Maine Association Sermon
October 14, 1962
“For there shall be no night there.” – Revelation 21:25
There is a state of unrest in the religious world today. It is not a state of conflict, in which the lines are definitely and distinctly formed, but rather it is a state of dissatisfaction with old views, a relaxing of old denominational ties, a lack of interest in religious dogmas, and increased interest in what are called practical good works. People of different religions never regarded each other with so charitable a spirit as they do today.
This is somewhat as it was when the Lord came on earth. At that time the Roman empire was dominant. It was supreme in government and in influence in Europe and in a considerable part of western Asia. It, too, was tolerant of opinion, provided the opinion did not interfere with the essentials of government. The Jews were tolerated, and enjoyed freedom of worship. The temple at Jerusalem was even rebuilt for them under a Roman governor. But the central government would not allow any authority to be set up that might be opposed to the governing body, and the Christians were persecuted because it was thought that in the worship of Christ they were setting up a kind of monarchy within the state.
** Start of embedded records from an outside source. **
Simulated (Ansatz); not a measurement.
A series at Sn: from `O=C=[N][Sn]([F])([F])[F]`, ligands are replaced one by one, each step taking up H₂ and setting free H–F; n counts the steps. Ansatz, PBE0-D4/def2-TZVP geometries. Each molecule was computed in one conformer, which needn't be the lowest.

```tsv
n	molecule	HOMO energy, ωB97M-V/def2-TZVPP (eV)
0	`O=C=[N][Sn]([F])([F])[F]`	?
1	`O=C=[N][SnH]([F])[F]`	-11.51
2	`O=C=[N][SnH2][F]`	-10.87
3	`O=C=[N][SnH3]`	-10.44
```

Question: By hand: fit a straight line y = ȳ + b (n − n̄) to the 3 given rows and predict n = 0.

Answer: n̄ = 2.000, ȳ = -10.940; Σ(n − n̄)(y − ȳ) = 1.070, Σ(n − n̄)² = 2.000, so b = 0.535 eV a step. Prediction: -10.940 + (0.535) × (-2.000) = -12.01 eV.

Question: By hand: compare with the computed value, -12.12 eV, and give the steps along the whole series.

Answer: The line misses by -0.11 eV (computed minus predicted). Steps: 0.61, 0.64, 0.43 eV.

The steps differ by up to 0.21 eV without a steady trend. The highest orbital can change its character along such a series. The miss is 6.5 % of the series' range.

A new era, however, had dawned upon the world, and Rome was unable to turn it back. Truth has the power to overcome difficulties and to prevail over error. The Apostles went forth to proclaim the truth by voice and by pen. Neither principalities nor powers could stop the advance of the new revelation, and in 325 A.D. the Roman emperor himself, Constantine, presided over the celebrated assembly of Christians at Nicea. The work of the early Christians was to make the Word of the Old and New Testaments the common possession of men.